3.2. Multi-Scale Application Experiments

This chapter designs four experiment scales: small, medium, medium-large, and large. In the community terminal logistics scenario, the truck speed is set to 30 km/h. UAV parameters reference the Fengyi Fangzhou 150 model, with a maximum payload of 50 kg and cruising speed of 72 km/h. Specific experimental parameters are listed in

Table 5. Parameter table for four scales of experimental base setup.

Size	Total Task Points	Total Number of Mission Sets	UAV Parameters		Truck
small	10~100	10	velocity	72 km/h	30 km/h
medium	15~150	15
medium large	20~200	20	load capacity	50 kg	/
Large	25~250	25

For details of the experimental OD matrix, please refer to Supplementary Materials in the attachment.

, and results from 27 experimental runs are visualized in Figure 9.

In Figure 9, the green dashed line denotes the drone saturation threshold, separating results into two regions:

Below the line: Regions where drone count $\mathrm{k}<\mathrm{k}*$, and each additional drone significantly reduces the final task’s earliest completion time (${\mathrm{T}}_{\mathrm{end}}$).

Above the line: Regions where $\mathrm{k}\ge \mathrm{k}*$, indicating diminishing returns–additional drones no longer substantially decrease total task duration.

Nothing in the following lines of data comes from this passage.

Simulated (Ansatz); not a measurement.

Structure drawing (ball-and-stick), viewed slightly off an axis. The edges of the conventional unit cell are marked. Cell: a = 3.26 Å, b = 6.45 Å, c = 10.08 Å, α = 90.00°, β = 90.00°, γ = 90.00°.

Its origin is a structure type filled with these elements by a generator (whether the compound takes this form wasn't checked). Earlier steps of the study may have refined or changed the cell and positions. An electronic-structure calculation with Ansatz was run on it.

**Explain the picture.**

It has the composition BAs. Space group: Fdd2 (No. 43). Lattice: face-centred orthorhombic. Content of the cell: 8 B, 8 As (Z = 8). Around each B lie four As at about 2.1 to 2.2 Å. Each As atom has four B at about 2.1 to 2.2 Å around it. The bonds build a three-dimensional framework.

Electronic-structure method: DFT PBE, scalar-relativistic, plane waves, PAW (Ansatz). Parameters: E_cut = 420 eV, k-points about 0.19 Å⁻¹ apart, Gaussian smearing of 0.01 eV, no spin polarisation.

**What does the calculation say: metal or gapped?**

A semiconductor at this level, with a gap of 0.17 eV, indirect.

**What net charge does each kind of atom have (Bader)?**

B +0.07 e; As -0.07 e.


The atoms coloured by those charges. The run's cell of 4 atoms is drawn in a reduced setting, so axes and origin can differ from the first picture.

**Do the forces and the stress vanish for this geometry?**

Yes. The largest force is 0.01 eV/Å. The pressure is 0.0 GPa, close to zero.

Analysis shows that as $\mathrm{k}$ increases beyond $\mathrm{k}*$, the marginal improvement in ${\mathrm{T}}_{\mathrm{end}}$ progressively declines, approaching less than 1% relative reduction.

As shown in

Table 6. Final Task Point Execution Time Advance Improvement Scale.

Total Number of Mission Sets	Number of Drones
	$∆\mathit{t}\left(\mathit{f}\mathit{i}\mathit{n}\mathit{a}\mathit{l}\right)<0.2\mathit{h}$	$∆\mathit{t}\left(\mathit{f}\mathit{i}\mathit{n}\mathit{a}\mathit{l}\right)<0.1\mathit{h}$
10	5	5
15	6	7
20	7	7
25	7	8

, the number of UAVs required to achieve $∆t\left(final\right)<0.1h$ remains fixed at around seven groups, even as the problem size increases. While this plateau reflects the law of diminishing returns in multi-UAV deployment, it also stems from how the experimental parameters mirror community-logistics characteristics—namely, nearly uniform task execution times and only slight variation in travel times. These conditions induce a cyclic structure across any seven adjacent nodes, enforcing a fixed service sequence for each UAV and thereby capping overall efficiency gains despite significant problem-scale growth.

3.3. Multi-Instance Test Experiment

In Section 3.2, the Fengyi Fangzhou 150 drone was used as a baseline case for preliminary experiments in a simulated urban community area of Nanjing. To further validate the joint scheduling model’s generalizability, large-scale experiments were conducted with one truck and two drones across 250 customer points distributed in a metropolitan logistics zone [5 km × 5 km], using three mainstream logistics drones: China Post’s Fangzhou 150, JD.com’s JDX-20 and SF Express’s PW.Orca.

Table 7. Final Task Point Execution Time Advance Improvement Scale.

Drone Models	Loading Capacity	Velocity	Total Number of Mission Sets
Fangzhou 150	50 kg	72 km/h	6
PW.Orca	15 kg	130 km/h	18
JDX-20	10 kg	98 km/h	25

Notice: For details of the experimental OD matrix, please refer to Supplementary Materials in the attachment.

lists the payload, speed, and endurance parameters for each drone. Figure 10 depicts cross-drone task allocation and truck routing across the geographic zone, with Figure 10a–c showing detailed spatial distributions for the Fangzhou 150, PW.Orca, and JDX-20, respectively. Quantitative outcomes are summarized in

Table 8. Final Task Point Execution Time Advance Improvement Scale.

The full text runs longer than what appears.